A couple of days ago I wrote about the new paper by Steven Sherwood and Nidhi Nishant, which was reporting the release of an updated radiosonde dataset, and findings from an analysis of those data.
|Data sources: Scripps and GISS/NASA|
One of the things the authors reported was the "tropospheric hot spot" - though they didn't use that term in the paper itself (only the press release). I've never previously thoroughly looked into this myself. I knew about it in general terms, because some deniers point to what they regard as lack of evidence as evidence that global warming isn't happening. Which is really, really weird when you think about it. Or when you look at surface temperature data as in the chart on the right.
Anyway, I decided to go and learn more about this so-called "tropospheric hot spot".
That hot "spot" is not really a spot and it's not very hot
Although it's in the troposphere, it's not really a "spot. It's more like a band in the upper troposphere above the tropics. Neither is it hot. The air is quite cold when you get a few kilometres up in the air. Also it's not a temperature at a particular time, it's the trend in the temperature over time. The diagram from the Sherwood and Nishant paper demonstrates this:
|Figure 1. Temperature trend 1960–2012 versus latitude and pressure. The value for each latitude and pressure is the medians of the trends at individual stations in that (10°) latitude bin. Units are °C per decade. Source: Sherwood15|
What the diagram above shows is the temperature trend at different levels in the troposphere, going from south to north (left to right) above the earth. The red colour is the greatest trend. You can see the blobs that show fastest warming at height, between around 30 south and 20 north. The y axis is pressure. Pressure drops with altitude. The blobs are evident from around 500 hPa upwards to near the interface between the troposphere and the stratosphere.
Some terms used when talking about the temperature rise in the atmosphere above the tropics are:
- Lapse rate. This is the rate of decrease of temperature with increasing height above the surface.
- Adiabatic. This refers to a process in which there is no heat gained or lost.
- Moist adiabatic lapse rate (MALR). The dry adiabatic lapse rate is the rate of decrease of temperature in dry air, and the moist, as you can guess, is that in moist air. That is, the rate of decrease in temperature with altitude, of a parcel of air, as it rises in the atmosphere under adiabatic conditions. The moist adiabatic lapse rate has to be less than the dry adiabatic lapse rate. This is because as water vapour rises it gets colder and condenses into water (or freezes into ice) . This condensation releases latent heat - the air at that height gets warmer than it would if there was no condensation (or freezing).
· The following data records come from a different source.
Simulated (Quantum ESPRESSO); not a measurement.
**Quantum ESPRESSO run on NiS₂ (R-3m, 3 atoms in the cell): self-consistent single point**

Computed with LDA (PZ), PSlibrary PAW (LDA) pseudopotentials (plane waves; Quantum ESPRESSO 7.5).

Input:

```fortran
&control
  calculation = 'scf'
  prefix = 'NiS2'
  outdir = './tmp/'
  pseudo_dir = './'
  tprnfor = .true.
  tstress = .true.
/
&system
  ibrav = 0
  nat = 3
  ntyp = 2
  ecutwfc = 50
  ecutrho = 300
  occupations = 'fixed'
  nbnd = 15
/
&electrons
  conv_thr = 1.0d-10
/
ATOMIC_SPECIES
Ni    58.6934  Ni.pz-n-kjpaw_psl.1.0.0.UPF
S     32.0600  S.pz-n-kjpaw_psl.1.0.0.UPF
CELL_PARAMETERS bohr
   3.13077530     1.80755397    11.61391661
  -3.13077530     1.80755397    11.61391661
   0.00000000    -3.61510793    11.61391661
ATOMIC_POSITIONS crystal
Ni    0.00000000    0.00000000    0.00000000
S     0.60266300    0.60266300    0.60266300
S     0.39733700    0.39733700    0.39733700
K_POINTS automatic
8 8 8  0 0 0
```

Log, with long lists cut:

- Tropical lapse rate. This is the lapse rate in the atmosphere above the tropics.
- Troposphere. This is the layer of the atmosphere immediately above the surface. The layer above that is the stratosphere. (Then there is the mesosphere, the thermosphere and the outer layer is the exosphere - see here.)
Expectations of the tropical lapse rate
Atmospheric physics indicates that above the tropics, the temperature decrease in the troposphere above the tropics should increase faster as the world warms. That is, there is a region where the rate of warming should be faster than the rate of warming at the surface. Now this isn't just from greenhouse warming. It should happen regardless of the cause. It could be from El Nino or from solar warming. In a discussion at Climate Dialogue, Steve Sherwood wrote:
Based on theoretical considerations and simulations with General Circulation Models (GCMs), it is expected that any warming at the surface will be amplified in the upper troposphere. The reason for this is quite simple. More warming at the surface means more evaporation and more convection. Higher in the troposphere the (extra) water vapour condenses and heat is released. Calculations with GCMs show that the lower troposphere warms about 1.2 times faster than the surface. For the tropics, where most of the moist is, the amplification is larger, about 1.4.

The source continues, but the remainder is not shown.